Plus-size women are being forced online because they can’t buy basic clothes in Ireland’s high street shops, according to a body positivity advocate.
It comes after actress Lena Dunham warned that overweight women are being dehumanised by the fashion industry.
On Newstalk Breakfast this morning, body positivity advocate Michelle McCormick said there are “only a couple” of high street shops in Dublin that cater to plus-size women.
“I would say maybe two shops out of all the shops you can think of on those main shopping streets,” she said.
“We are talking about underwear, we’re talking about bras, we’re talking vests, leggings, jeans, joggers, active-wear – really, really basic things – to the point where most plus-size women I know just don’t bother with bricks and mortar shopping at all.
“Everything is done online and the availability of those kind of basics is very tough to access because the brands that are out there that are doing plus size – the likes of Asos, misguided and Boohoo – it is all very trend-driven throwaway pieces that are not made to last.”
Ms McCormick said the need to shop online can make it “a real struggle to try and just simply clothe yourself” if you need something urgently.
She also warned that the lack of choice on the high street leaves plus-size women isolated socially.
“Shopping is a social activity as well that people do with their friends and their families but if I go shopping with my mother what I am doing is walking after her through shop after shop watching her try things on and there is nothing for me to do,” she said.
“Shopping is a huge social activity for young girls where they walk around with their friends and for some of those girls who are plus-size, they are walking around seeing their friends try things on and it is very exclusionary and quite isolating.
“You do just feel completely left out of this part of society that is fashion and clothing and style almost.”
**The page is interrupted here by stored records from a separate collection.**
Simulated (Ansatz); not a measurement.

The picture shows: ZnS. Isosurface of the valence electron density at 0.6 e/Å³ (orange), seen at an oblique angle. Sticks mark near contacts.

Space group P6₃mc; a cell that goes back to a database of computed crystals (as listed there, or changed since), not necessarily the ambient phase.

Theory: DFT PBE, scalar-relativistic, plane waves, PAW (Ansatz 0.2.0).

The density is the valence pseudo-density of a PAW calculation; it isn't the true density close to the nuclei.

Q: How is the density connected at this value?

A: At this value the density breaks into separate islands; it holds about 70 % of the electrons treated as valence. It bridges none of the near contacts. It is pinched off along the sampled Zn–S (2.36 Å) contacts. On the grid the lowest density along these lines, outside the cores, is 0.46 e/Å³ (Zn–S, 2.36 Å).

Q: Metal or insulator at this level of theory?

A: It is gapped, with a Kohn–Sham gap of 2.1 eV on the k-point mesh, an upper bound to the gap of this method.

She said plus-size women need more options from the city’s major outlets.
“On the high street, I would love to see our big everyday staple brands like Penneys and Dunnes and places really expanding their ranges so you can go in and buy a pair of pyjamas let’s say,” she said.
“But then, for style over and above that, I would really like to see a push by the ethical and sustainable brands to expand their size range so that plus-size shoppers actually have a choice.”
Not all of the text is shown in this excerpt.